By Bradley Bambarger | Published March 2019
In his heady liner notes for Dialectical Imagination, drummer Rob Pumpelly explores the idea of achieving “aesthetic ecstasy” in music. The aim in this being to blur the boundaries between composition and improvisation by transcending “conventional self-awareness.” The drummer’s particular vehicle for going into what many other performers would call “the zone” is Dialectical Imagination, a duet with pianist Eli Wallace. The pair’s third album, begins with ritualistic chimes, directly invoking John Coltrane and Rashied Ali’s Interstellar Space.

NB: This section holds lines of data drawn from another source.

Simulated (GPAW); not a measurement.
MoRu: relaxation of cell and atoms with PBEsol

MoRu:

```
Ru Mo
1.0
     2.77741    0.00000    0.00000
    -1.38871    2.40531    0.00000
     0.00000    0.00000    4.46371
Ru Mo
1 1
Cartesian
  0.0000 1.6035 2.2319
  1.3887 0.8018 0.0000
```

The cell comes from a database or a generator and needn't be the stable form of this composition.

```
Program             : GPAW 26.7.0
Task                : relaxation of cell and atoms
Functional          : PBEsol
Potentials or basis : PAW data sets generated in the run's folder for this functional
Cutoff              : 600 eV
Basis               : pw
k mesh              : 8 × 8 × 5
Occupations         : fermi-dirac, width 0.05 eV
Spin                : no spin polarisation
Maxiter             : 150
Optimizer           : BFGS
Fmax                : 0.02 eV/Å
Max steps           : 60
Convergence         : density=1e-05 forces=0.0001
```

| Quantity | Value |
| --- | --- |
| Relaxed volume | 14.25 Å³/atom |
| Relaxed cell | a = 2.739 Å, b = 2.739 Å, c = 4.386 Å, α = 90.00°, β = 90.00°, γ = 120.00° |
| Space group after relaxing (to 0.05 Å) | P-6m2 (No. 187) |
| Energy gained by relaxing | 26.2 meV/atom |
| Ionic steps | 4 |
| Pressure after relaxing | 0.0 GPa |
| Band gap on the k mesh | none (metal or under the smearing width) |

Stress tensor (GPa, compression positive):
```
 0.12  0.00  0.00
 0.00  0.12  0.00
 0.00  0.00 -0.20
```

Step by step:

From those scene-setting chimes, opener “Immutable Light” undulates with waves of piano and shimmering cymbal work; the piano drops out in the middle for the rumble of an extended drum solo. It’s a gorgeous track, but the music gets progressively volatile from there. “Vanished” showcases Wallace at his best, blending rhythmic intensity with innate lyricism; the final quarter of the piece is like a post-storm sunburst of melody. “Rung” begins with ruminatively spinning piano and kindred-spirit drumming, though the piece eventually takes off into a rhythmic/textural vortex for much of its length. And album closer “Infusion” immediately explodes with a dense, crashing energy redolent of Cecil Taylor, though, there are recurring piano and drum hooks that draw listeners through the track.
The record’s holistic blend of composition and improvisation, melody and rhythm, volatility and inwardness plays well on repeat, conjuring an atmosphere increasingly easy to give oneself over to.
Dialectical Imagination: Immutable Light; Vanished; Rungs; Infusion. (41:49)
Personnel: Eli Wallace, piano; Rob Pumpelly, drums.